Catcher: Bengie Molina, San Francisco Giants
A tough pick in an extremely weak field. Molina's only batting .259, but his 10 home runs and 46 RBIs puts him in.

Outfielders: Justin Upton, Arizona Diamondbacks; Carlos Lee, Houston Astros; Ryan Braun, Milwaukee Brewers
All three are hitting over .300. Lee has been killer for some time, and shines as a testament to a bad trade by the White Sox. Ibanez's .312 average and 22 HR and Upton's .309 BA and 14 HR put them in.

Copyright 2009 - Wait Til Next Century.

Monday, July 6, 2009

American League All-Star Ballot

Next week is the 2009 edition of the Major League Baseball All-Star Game.

Selections for both teams often are controversial because they are picked by the fans, leaving it more of a popularity contest rather than one based on the merits of the players.

With that, this is the ballot I submitted last week on the fan balloting on MLB.com before voting closed at the end of the day Thursday, July 2. Today we will cover the American League, and tomorrow the National League.

First, the junior circuit:

First Base: Miguel Cabrera, Detroit Tigers
This was somewhat of a tough call between Cabrera and the Red Sox's Kevin Youkilis. Both have comparable stats (Cabrera: .331 batting avrage with 16 home runs, Youkilis: .314 BA with 14 HR). It could be made even more complicated with Minnesota's Justin Morneau (.309 average with 19 HR) thrown in the mix.

In the end, I used the Most Valuable Player criteria. Could the Red Sox do as well without Youkilis? More than likely. The Tigers don't do as well without Cabrera.

Second base: Aaron Hill, Toronto Blue Jays
This is based on overall skill and best stats. Hill has a .301 average with 19 home runs. The Yankees' Robinson Cano comes close (.300 average and 12 home runs).

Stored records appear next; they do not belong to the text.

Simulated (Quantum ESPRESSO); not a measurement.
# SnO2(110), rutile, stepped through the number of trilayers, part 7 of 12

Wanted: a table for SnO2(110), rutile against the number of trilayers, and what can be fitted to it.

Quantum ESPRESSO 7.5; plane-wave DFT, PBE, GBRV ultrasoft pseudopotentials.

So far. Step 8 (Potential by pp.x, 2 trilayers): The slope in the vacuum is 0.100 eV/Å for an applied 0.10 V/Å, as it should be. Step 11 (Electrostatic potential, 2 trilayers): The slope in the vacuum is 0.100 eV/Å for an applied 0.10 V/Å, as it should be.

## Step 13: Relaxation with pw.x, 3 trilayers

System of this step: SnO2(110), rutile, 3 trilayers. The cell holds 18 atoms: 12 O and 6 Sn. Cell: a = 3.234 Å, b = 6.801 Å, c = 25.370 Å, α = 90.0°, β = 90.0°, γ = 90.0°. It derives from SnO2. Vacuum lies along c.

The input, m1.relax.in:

Shortstop: Derek Jeter, New York Yankees
We'll call him the sexy choice, because he has been consistently good (.309 BA, 9 HR this year) for several years. It was hard to ignore Tampa Bay's Jason Bartlett's .362 average, but the three-week stint on the disabled list kills his selection.

Third base: Evan Longoria, Tampa Bay Rays
Purely statistically driven in a weak field. Longoria's .297 average and 16 home runs puts him over despite the Blue Jays' Scott Rolen's .333 average.

Catcher: Joe Mauer, Minnesota Twins
No contest here. When you got a player hitting to close .400 (.392 as of July 2) like Mauer, he must be picked, no questions asked.

Outfielders: Ichiro Suzuki, Seattle Mariners; Torii Hunter, Los Angeles Angels; Johnny Dye, Chicago White Sox
Ichiro and Torii Hunter were gimmes, but Dye was a tougher pick over the Yankees' Johnny Damon and the Orioles' Andruw Jones.

Tomorrow we will look

Copyright 2009 - Wait Til Next Century.

Friday, July 3, 2009

Running laps around the Web...

-- A Cubs fan in Buffalo Grove, Ill., has taken drastic measures to turn around the Cubs' season, vowing to eat only 500 calories a day until the Cubs either win five games in a row or end their season. It might be a long rest of the summer.

-- A detailed look at the frustrations of following this year's Cubs (Warning: Strong language).

-- A more positive look at the Cubs' season: They are only 2.5 games out of first after last night's 9-5 win over the Brewers, the same distance they were on May 8 when Aramis Ramirez went on the disabled list with a dislocated shoulder.

-- Sports Illustrated takes a look at Aplington-Parkersburg High football coach Ed Thomas, who was gunned down last week while supervising his team's off-season workouts.

-- A debate on how the Blackhawks have done in the free agent market so far, especially in light of signing Marian Hossa to a 12-year deal.

-- Former Bulls and now Pistons guard Ben Gordon takes some parting shots at his former club.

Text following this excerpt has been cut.